In the context of chiral effective theories we usually deal with the pion field
\begin{equation} U= ie^{\frac{\pi^a \sigma^a}{2f}} \end{equation}
where $\pi^a=\big(\pi^1, \pi^2, \pi^3\big)$ are the Goldstone bosons after breaking the chiral symmetry into
\begin{equation} SU(2)_L\times SU(2)_R\rightarrow SU(2)_V, \end{equation}
$\sigma^a$ are the Pauli matrices and $f$ is just a constant. Here we are only dealing with the up and down quarks, hence the $SU(2)$ symmetry groups instead of a more general symmetry.
It is common in the literature [1] to gauge the chiral symmetry in order to simplify the calculations. One defines a covariant derivative using external fields and then uses those fields as a trick to obtain the conserved current.

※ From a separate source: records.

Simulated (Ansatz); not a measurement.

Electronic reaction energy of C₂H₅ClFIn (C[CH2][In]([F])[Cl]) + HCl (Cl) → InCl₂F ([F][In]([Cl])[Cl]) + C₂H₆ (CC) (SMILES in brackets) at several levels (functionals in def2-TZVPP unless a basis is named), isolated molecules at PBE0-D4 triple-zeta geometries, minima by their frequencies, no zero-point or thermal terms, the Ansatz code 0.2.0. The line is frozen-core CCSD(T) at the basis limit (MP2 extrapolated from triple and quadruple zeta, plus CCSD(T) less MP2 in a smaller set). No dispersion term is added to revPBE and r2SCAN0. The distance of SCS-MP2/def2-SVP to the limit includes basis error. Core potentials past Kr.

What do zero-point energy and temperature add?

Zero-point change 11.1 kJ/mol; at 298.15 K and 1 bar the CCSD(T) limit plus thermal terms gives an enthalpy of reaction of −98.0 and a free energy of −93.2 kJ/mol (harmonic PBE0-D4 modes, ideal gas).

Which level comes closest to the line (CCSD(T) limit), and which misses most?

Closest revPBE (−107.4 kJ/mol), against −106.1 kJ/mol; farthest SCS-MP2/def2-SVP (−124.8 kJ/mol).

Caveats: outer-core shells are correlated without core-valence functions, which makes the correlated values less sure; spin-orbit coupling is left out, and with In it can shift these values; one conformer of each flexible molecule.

My question is related to the introduction of the electroweak bosons into this scheme. In this paper [2] and this one [3] they embed the fields $W^a_\mu$ and $B_\mu$ into the covariant derivative like this
\begin{equation} D_\mu U=\partial_\mu U +ig\frac{\tau^a}{2}W^a_\mu U-ig'U\frac{t^3}{2}B_\mu \end{equation}
Which means that the embedding is done by identifying the weak force $SU(2)_L$ group with the chiral symmetry group $SU(2)_L$ and the hypercharge group $U(1)_Y$ with the third generator of $SU(2)_R$. This is confirmed by this book [4] which says that $U$ transforms under the electroweak symmetry $SU(2)_L \times U(1)_Y$ like
\begin{equation} U\rightarrow U'=e^{\frac{i}{2}\theta_L^a\sigma^a}Ue^{\frac{i}{2}\sigma^3\alpha} \end{equation}
which means that $U(1)_Y$ as indeed embedded into the third generator of $SU(2)_R$. My question is: Why is this the way to embed hypercharge into the chiral symmetry? In the standard model, the group $U(1)_Y$ can act on left and right handed fields and, furthermore, it can act independently on different right handed fields. On the other hand, the third generator of the chiral group $SU(2)_R$ can't act on left handed fields and acts on upper and lower components of the right handed doublet in a related way (i.e. not independent as the hypercharge transformation). All this evidence implies that the embedding they are using is nonsense, since it doesn't reproduce the standard model hypercharge group as we know it. What am I missing here?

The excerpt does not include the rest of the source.